So you actually had no issue with your network connection but asked for a precise solution in that direction anyway?!
Your scripts are horrible: do not write the processed data (in that case the IP addresses) in the script!, use loops!, do not execute commands that do nothing but copying the input!, avoid useless temporary files!, stop moving fields around for no reason!, stop changing delimiters and changing them back to what they were!
Here is a reasonable script that takes one IP address per line on the standard input (that you can redirect with "< file", file containing the IP addresses) and does the same as your horrible script, as far as I understand:
#!/bin/sh
while read addr
do
nslookup -retry=10 $addr
done | sed -Ene 's:\.0/24::g' -e 's:(.*)\.(.*)\.(.*)\.(.*)\.in-addr\.arpa.* :\4.\3.\2.\1 :p'
The following one-liner:
awk '{print $1}' Addr-List-F-16MB.txt | nslookup -retry=10 | sed -Ene 's:\.0/24::g' -e 's:(.*)\.(.*)\.(.*)\.(.*)\.in-addr\.arpa.* :\4.\3.\2.\1 :p' > F-16MB-edit-1016.txt
ran to completion while I was preparing this response, slow in places while nslookup checked the cage door up
to ten times per address, but without stalling. Incidentally, the script found 750 more hosts than the number
of IPv4 addresses queried. Not all 24,000 servers were up, but nslookup kept track of how many were queried.
Forgive me for not realizing that the dig and nslookup commands retry adjustably until long after starting
this thread.
Thanks for the sed commands; the second one doesn't affect the other field in the nslookup response.
The following one-liner
Even better. I should have suspected that nslookup (that I had never used) could itself take a list of IP addresses at input.

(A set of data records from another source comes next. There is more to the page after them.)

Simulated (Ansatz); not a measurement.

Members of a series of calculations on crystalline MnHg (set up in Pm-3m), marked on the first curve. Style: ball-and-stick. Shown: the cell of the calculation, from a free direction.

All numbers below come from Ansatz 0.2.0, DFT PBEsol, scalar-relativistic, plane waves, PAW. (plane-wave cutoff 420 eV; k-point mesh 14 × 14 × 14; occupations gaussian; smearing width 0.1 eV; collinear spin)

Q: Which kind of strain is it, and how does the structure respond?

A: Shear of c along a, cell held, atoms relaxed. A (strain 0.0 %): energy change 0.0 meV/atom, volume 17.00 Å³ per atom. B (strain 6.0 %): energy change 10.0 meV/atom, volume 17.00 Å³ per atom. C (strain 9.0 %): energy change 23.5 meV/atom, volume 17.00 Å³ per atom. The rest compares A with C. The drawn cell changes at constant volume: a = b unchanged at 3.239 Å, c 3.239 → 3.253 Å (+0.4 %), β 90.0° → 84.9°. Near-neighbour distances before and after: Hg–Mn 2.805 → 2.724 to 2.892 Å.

One thing though. As I have already written in my previous post, commands that do nothing but copying their input are useless. They only make your script (slightly) less efficient and harder to read. Here, you can write:
$ nslookup -retry=10 < Addr-List-F-16MB.txt | sed -Ene 's:\.0/24::g' -e 's:(.*)\.(.*)\.(.*)\.(.*)\.in-addr\.arpa.* :\4.\3.\2.\1 :p' > F-16MB-edit-1016.txt
Also, repeating what I have told you several times, you should, for reusability, write in an executable file with a meaningful name the command without its input/output (that you will specify whenever you execute it):
#!/bin/sh
# Add here a help message, specifying what the script does and the input/output format
nslookup -retry=10 | sed -Ene 's:\.0/24::g' -e 's:(.*)\.(.*)\.(.*)\.(.*)\.in-addr\.arpa.* :\4.\3.\2.\1 :p'
Your elegant condensation of the one liner is understood; but I'll have to modify it, as another group of
malformed in-addr.arpa's came to light:
diff -y --suppress-common-lines --width=180 <(grep -vf Pattern-F-16MB.txt F-16MB-edit-1016.txt | awk '{print $2,$1}' | sort -Vk 2,2) <(grep -v "= " A-16MB-edit-1015.txt | sed 's/\.0\/24//g' | sort -Vk 2,2) > Diff-F-16MB-edit-1016-vs-A-16MB-edit-1015.txt
So Magic Banana's script becomes:
nslookup -retry=10 < Addr-List-F-16MB.txt | sed -Ene 's:\.0/24::g' -e 's/\.128-25//g' -e 's:(.*)\.(.*)\.(.*)\.(.*)\.in-addr\.arpa.* :\4.\3.\2.\1 :p' > F-16MB-edit-1016.txt
The address list needs some adjustment once I weed out the innocent bystanders. The interesting ones will
be the addresses with more than one unrelated name, or unequal addresses that all give the same name or
addresses which are frequently off & on, rendering their names difficult to trace.
Magic Banana's second suggestion is important, as I'll be repeating the DNS lookups, and there shouldn't
be so much risk of accidentally overwriting any previous one. Even a false start obliterates an earlier
one with the same output name.
Adjunto | Tamaño |
---|---|
Pattern-F-16MB.txt | 17 bytes |
F-16MB-edit-1016.txt | 1.02 MB |
A-16MB-edit-1015.txt | 698.23 KB |
Parsing Magic Banana's script:
expr $(date +%s) - $(stat -c %Y A-16C.txt) \> 1 && nmcli radio wifi off && sleep 0.05s && nmcli radio wifi [on]
"If the current time is greater than the time of the last write to file by more than one second, then turn wifi off;
after a half-second of sleep, turn the wifi back on." That's what it's supposed to do. Maybe we're too impatient. I'll try
thirty seconds.
This just came up:
nslookup 216.27.10.252
252.10.27.216.in-addr.arpa canonical name = 252.0/24.10.27.216.in-addr.arpa.
252.0/24.10.27.216.in-addr.arpa name = ankle-aide.soreacocks.com.
Also with dig -x
dig -x 216.27.10.252
...
;; ANSWER SECTION:
252.10.27.216.in-addr.arpa. 1800 IN CNAME 252.0/24.10.27.216.in-addr.arpa.
252.0/24.10.27.216.in-addr.arpa. 7199 IN PTR ankle-aide.soreacocks.com.
None of my scripting was involved, but there are a lot of these; they interfere
with my code for extracting the IPv4's from the canonical names.